The doomsday scenario vis-à-vis Kashmir being portrayed with alarming alacrity by a clutch of prominent personalities that include the historian Ramachandra Guha and the ex-Home Minister P. Chidambaram—in two newspaper articles—is a troubling example of intellectual non-leadership.

With articles ominously titled, “The darkness deepens…” and “Kashmir is sliding into disaster”, these worthies indulge in misleading homilies that advertently or inadvertently undermine the moral, legal and constitutional foundations of democratic India; naïve appraisals that succumb to the shenanigans of a stone-pelting, tantrum throwing segment of India’s population.

These writings can hardly qualify as mature, studied calls for reassessment of government policy; they are hackneyed clichés, with sensational attributes that are designed to discredit the current government’s hard line no-nonsense policy, rather than provide an effective alternative solution.
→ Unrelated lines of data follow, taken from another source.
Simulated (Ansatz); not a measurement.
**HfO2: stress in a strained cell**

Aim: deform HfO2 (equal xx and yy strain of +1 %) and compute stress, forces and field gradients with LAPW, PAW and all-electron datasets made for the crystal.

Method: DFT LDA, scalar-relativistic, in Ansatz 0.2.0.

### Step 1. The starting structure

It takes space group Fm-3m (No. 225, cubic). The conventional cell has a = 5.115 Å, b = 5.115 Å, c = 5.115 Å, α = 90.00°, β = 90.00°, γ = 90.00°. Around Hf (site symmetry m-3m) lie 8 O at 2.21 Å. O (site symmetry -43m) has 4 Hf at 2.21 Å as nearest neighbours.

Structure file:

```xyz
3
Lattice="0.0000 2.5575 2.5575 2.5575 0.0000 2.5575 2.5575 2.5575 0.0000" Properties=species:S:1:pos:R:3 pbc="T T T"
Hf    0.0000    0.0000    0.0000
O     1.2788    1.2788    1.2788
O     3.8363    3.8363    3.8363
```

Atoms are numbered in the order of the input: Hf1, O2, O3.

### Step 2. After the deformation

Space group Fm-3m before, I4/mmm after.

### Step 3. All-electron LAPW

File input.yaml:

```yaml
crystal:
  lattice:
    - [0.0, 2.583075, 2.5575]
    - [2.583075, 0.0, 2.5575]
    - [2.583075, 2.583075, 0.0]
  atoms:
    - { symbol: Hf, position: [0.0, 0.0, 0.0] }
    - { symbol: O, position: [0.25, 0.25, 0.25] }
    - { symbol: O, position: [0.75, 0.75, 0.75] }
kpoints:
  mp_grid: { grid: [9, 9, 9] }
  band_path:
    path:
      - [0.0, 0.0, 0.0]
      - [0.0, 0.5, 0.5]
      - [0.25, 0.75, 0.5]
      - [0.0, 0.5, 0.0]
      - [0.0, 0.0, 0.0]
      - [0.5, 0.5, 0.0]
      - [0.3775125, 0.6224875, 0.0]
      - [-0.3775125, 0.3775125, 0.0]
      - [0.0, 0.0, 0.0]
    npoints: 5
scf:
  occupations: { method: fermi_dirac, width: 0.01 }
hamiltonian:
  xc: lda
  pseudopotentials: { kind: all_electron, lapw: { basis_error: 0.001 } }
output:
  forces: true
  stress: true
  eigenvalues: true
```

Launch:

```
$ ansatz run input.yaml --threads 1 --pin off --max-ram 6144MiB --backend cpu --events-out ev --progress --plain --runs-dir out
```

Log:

P. Chidambaram enumerates a set of urgent measures that he deems vital to salvage the situation—Governor’s Rule, dialogue with stakeholders, interlocutors and trimming the Army presence—positing them as new suggestions. In fact, all these measures have been tried out by successive governments belonging to both Congress and BJP, with negative consequences. Governor’s Rule was imposed five times since 1990, with two protracted terms lasting 6 years and 264 days and 178 days respectively; interlocutors have been appointed several times and countless attempts at dialogue have been made.

All that this soft approach has produced is a deceptive façade of intermittent periods of false tranquillity allowing radicalism to flourish unhindered and engendering in Kashmiris a hubris that holds India perpetually hostage with the threat of violence, even as it continues to partake of Indian largesse.

Ramachandra Guha’s contention that the Indian case in Kashmir is “made fragile in the present by the rising tide of jingoism, which insists that the government of India and the Indian Army have never made a mistake in Kashmir, indeed can never make a mistake in Kashmir,” is a flawed inference.

Terms like jingoism and hyper nationalism make for sensational reading, but suggest a vacuity of sound counter-logic. Not to stand by one of the most professional armies in the world is shameful. By and large, with the exception of a few isolated instances, Indian Army has functioned within the framework of human rights and the Indian Constitution. Even the incident of a protestor being tied to the front of a jeep falls into the realm of acceptability, when matched with the eventual outcome that saved scores of human lives.

To buttress my claim about the Indian Army, I reproduce a question that I posed more than 15 years ago (The New York Review of Books. 8 March, 2001) and is still valid today: “When the Pakistani army let loose a reign of terror in Bangladesh in 1971, nearly ten million Bangladeshis crossed over to India. The number of refugees is directly proportional to the degree of victimization. If the atrocities perpetrated by the Indian Army on the Kashmiri Muslims are so widespread and gruesome…then why are the Muslims not fleeing the valley? Why are not refugees pouring into Pakistan?”

To compromise with the separatist forces would be to accept violence as a modus operandi for change, condone ethnic cleansing and celebrate religious fundamentalism.

It is sheer foolhardiness to return to a toothless policy with a dismal record of over 25 years of failure. The current hard-line policy—which was in response to the unprovoked violence that erupted post Burhan Wani’s killing—has been, in effect, for barely less than a year. Temporary setbacks must not prompt any change.

Concomitantly, there would be no objection to India’s liberal civil society (represented by the likes of the authors) opening up channels of communication with the Kashmiris to convince themselves of the utility or futility of such an approach. If they are able to persuade Kashmiris to eschew violence, disown Pakistan and relocate the Kashmiri Pandits, the Indian government will certainly respond graciously. But till then the government must stay its present course.